The Measurement Gap — Iain Harlow

We are pushing AI-mediated interactions into the world at enormous scale: customer support, education, coaching, onboarding, healthcare triage. Hundreds of millions of conversations a day are now conducted between humans and systems that were not there a year ago. This is happening very quickly, and it raises a question that I think deserves more attention than it is getting: how do we know whether these interactions are actually good for the people on the receiving end?

The short answer is that, for the most part, we do not.

We measure what the system did. We count tickets closed, sessions completed, messages sent, and response latency. These numbers are easy to collect and they look convincing on dashboards, but each one quietly encodes a theory about what matters. The theory behind “tickets closed” is that the goal of a support interaction is to close the ticket. The theory behind “sessions completed” is that the goal of a learning experience is to finish it. These are reasonable-sounding proxies, and they are also, in many cases, wrong.

The actual goal is that the human on the other end felt helped, felt understood, and left the interaction more capable or more confident than when they arrived. That goal does not appear on any dashboard I have seen, and I think its absence is a significant blind spot in how we deploy AI today.

The metrics we choose encode our theory of what matters. If that theory is shallow, the AI will optimise for shallowness.

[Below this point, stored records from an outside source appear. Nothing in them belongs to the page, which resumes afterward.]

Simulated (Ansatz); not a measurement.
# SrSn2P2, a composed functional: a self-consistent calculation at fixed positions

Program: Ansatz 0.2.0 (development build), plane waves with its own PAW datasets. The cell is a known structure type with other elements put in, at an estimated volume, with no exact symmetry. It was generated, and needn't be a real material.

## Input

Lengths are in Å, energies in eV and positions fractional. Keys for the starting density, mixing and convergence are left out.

There is a story that has been circulating in the industry which illustrates this clearly. A company deployed AI to handle front-line customer support, and within months 50% of tickets were being resolved without a human. Response times dropped to seconds, support costs fell, and leadership was pleased with the results. Then renewal data came in, and net retention had fallen by six points.

What had happened was that many of the questions that looked like “how do I do X” were really something closer to “I am frustrated, confused, and losing confidence in this product.” A human representative would have picked up on that subtext, asked follow-up questions, and escalated the account. The AI answered the literal question and moved on. The customers were still struggling; the system simply could not see it.

The second-order effects were just as revealing. The support team, now handling only the cases that AI could not resolve, found themselves in permanent hard mode with no straightforward interactions to balance their day. One team member described the shift simply:

“I used to help people. Now I clean up messes.”

The most capable people on the team, who were also the people with the most options elsewhere, started leaving first. None of this showed up on any dashboard until it appeared in turnover data months later.

I recognise this pattern because I have seen a version of it in my own field. I spent eight years building adaptive learning systems, and one of the most important things I learned in that time was that completion and retention are almost unrelated; a student can finish every module in a course and remember very little of it a month later. The metric that clients cared about (completion rate) and the outcome that actually mattered (durable learning) were measuring different things, and optimising for one did not reliably improve the other.

The same disconnect appears wherever AI mediates a human experience. Engagement metrics for a learning platform do not tell you whether anyone actually learned anything. Completion rates for an onboarding flow do not tell you whether the new hire feels oriented or overwhelmed. Session duration for a coaching conversation does not tell you whether the person left with clarity or confusion. In each case, the metric captures the system’s activity while the human’s experience goes unrecorded.

What concerns me is that AI is extremely good at optimising for whatever metric you give it, which means the gap between what the dashboard shows and what the human actually felt can widen quickly, quietly, and at enormous scale.

We are deploying AI into human-facing interactions at a pace that far outstrips our ability to understand what those interactions actually feel like from the human side.

I do not think this is an intractable problem. It is, however, one that the industry has not yet taken seriously enough. We spend a great deal of energy on capability benchmarks, accuracy, hallucination rates, and cost per token, and comparatively little on the question of whether the people on the receiving end of all this capability are actually better off for the experience.

That question is worth working on. It will require new approaches to sensing what is really happening in AI-mediated interactions, and new ways of thinking about what “success” means when the human experience is the thing that matters most. I believe the tools and methods to do this are within reach, and I intend to write more about what that might look like in practice.